The French philosopher strikes me as polysyllabically delusional with nary any effort to relate the implications of imbrication to the problem at stake. (And I majored in philosophy at a Jesuit university and one of my Ph.D. prelims was American philosophy and its European antecedents.)

Indeed I quit teaching after 30 years for the more melioristic innovations of alternative journalism.Serendipitously, because my defection from Academe in 1982 mainly saved me the insane corruption of the Delusionists that inflicted most fatally, according to this review, North American humanist professors.(WHEW! that was close.)

Those abandoned colleagues should have been leading undergraduates through the new perils of mass culture. Instead they scrambled for tenure by boring each other with"serious" philosophy, ashamed as they had become comparing their thin gruel with the solid and escalating truths of natural science.

Never has shame been so intellectually corruptive. Their shallowness reminded me of the first papal declaration of infallibility in the nineteenth century when the Church was terrified by the inroads of Modernism. First proclamation: that the Virgin Mary was conceived without Original Sin, whatever that was.

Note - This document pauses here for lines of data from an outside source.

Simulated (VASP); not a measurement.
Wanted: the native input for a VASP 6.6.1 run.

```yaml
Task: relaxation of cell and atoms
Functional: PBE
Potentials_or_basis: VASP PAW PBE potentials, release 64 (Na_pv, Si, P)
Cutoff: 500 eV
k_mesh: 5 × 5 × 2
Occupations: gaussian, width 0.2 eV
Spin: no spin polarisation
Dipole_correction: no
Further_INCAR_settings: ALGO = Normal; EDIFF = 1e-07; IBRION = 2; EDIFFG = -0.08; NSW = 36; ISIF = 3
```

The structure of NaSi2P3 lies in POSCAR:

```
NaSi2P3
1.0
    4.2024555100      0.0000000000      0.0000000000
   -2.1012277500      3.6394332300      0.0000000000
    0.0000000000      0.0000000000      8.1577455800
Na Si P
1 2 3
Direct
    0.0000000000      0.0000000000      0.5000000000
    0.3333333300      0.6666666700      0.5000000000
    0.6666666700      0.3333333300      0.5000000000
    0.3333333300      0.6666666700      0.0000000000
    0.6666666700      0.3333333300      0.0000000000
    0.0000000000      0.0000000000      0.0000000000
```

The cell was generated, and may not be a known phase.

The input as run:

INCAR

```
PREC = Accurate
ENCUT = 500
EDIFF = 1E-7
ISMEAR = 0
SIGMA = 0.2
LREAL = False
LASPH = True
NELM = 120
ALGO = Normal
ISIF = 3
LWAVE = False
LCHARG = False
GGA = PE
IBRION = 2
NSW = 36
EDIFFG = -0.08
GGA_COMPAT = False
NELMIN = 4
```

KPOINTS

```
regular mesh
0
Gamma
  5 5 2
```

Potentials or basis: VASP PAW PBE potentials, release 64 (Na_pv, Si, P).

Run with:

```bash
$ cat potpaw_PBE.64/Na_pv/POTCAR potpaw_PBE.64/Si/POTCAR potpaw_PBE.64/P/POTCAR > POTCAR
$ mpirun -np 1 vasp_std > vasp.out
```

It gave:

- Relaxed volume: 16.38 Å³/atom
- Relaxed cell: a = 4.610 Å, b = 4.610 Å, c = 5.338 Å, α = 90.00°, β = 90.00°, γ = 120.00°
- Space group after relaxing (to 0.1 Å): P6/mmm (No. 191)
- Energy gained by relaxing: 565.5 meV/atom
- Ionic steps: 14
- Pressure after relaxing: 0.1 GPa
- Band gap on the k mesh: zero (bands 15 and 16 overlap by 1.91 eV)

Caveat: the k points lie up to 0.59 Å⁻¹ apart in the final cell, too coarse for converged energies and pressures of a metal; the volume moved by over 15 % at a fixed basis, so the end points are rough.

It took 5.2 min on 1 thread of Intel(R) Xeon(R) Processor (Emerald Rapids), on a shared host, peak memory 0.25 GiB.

Poor Saint Joseph, unwittingly doing his marital duties! Serious students of American politics realize that the "Christian" capitalism has recently derived from the Southern capitalists cynical reactions to Lyndon B.Johnson's legislation supporting black voters.

Jesus lovers turned into the likes of that nincompoop  Rush "Excellence in Broadcasting" Limbaugh and his Foxy likes. We have too many incompetent professors and too few Bill Moyers.